24th Feb, 2020 (06:20 AM PST) 58.0.52 Bug fix

JUPY-621: The Spark progress widget in Jupyter Notebooks displayed a harmless exception sometimes. This issue is fixed.

JUPY-636: Python kernels were not running with the environment attached to the cluster. This issue is fixed.

18th Feb, 2020 (01:07 AM PST) 58.0.49 Bug fix

PRES-3200: Presto was not supporting Hash in Ranger with Presto 0.208. Now it supports Hash in Ranger with Presto 0.208.

PRES-3242: Parquet binary statistics generated before PARQUET-251 were corrupted. To resolve this, Presto ignores Parquet binary statistics generated before PARQUET-251 was fixed.

PRES-3371: The issue where the Presto QueryInfo for a query was not retrievable is resolved now.

PRES-3421: Presto has improved CBO logic to prefer broadcast join in some queries for better performance.

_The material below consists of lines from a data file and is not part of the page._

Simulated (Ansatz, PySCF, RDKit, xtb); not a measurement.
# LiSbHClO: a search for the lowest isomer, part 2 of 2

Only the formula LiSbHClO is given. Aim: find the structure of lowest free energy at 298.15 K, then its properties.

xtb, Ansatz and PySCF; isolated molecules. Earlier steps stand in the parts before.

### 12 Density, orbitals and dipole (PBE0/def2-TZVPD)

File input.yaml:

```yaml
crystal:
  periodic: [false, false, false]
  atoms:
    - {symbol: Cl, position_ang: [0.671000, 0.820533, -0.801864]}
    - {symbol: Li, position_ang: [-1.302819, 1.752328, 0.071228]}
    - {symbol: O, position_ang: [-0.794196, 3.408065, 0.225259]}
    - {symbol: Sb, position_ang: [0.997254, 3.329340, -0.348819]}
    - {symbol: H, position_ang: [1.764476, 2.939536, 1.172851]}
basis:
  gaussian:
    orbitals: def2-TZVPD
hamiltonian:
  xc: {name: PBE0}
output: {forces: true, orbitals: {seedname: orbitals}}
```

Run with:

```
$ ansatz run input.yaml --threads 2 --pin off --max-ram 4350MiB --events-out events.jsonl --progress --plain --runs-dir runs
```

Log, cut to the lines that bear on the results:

13th Feb, 2020 (07:09 AM PST) 58.0.46 Bug fix ZEP-4330: Clusters start-up time had increased for the accounts with proxy settings as packages were taking a long time to load. This issue is fixed.
11th Feb, 2020 (01:50 AM PST) 58.0.45 Bug fix ZEP-4322: The changes in notebook paragraphs were not saved and the paragraphs were reverting to the previous state. This issue is fixed.
9th Feb, 2020 (07:54 AM PST) 58.0.43 Bug fix ACM-6456: To avoid unavailability of spot nodes or any interruptions in spot nodes’ availability, set required IAM permissions as defined in Additional Permissions. This ensures better fulfillment and resiliency in spot requests. Qubole has restored the fallback to use request-spot-instances in the absence of permissions to call ec2-spot-fleet for heterogeneous spot clusters.
7th Feb, 2020 (12:33 PM PST) 58.0.42 Bug fix HADTWO-2413: Inline credentials were missing from output’s results when a user queried an s3 path (with inline credentials) through s3a filesystem. This issue has been fixed now.
6th Feb, 2020 (12:37 PM PST) 58.0.41 Bug fix PRES-3419: Updating and pushing configuration operations failed for non-Presto clusters that were on R57 and earlier versions due to validation of the Presto version. This issue is resolved as non-Presto clusters do not validate the Presto versions now.
5th Feb, 2020 (5:41 PM PST) 58.0.40 Bug fix PRES-3412: Fixed a bug in the Ranger plugin that occurred while using Ranger user groups with Presto 317 (beta).
3rd Feb, 2020 (11:13 PM PST) 58.0.38 R58 Upgrade (Phase 1 frontend)
30th Jan, 2020 (03:53 AM PST) 57.0.111 Bug fix

AD-3111: Access to the get_creds API is now restricted to only the credentials of the default bucket.

PRES-3249: Fixed UnsupportedOperationException encountered with some complex outer join queries when dynamic filtering is enabled.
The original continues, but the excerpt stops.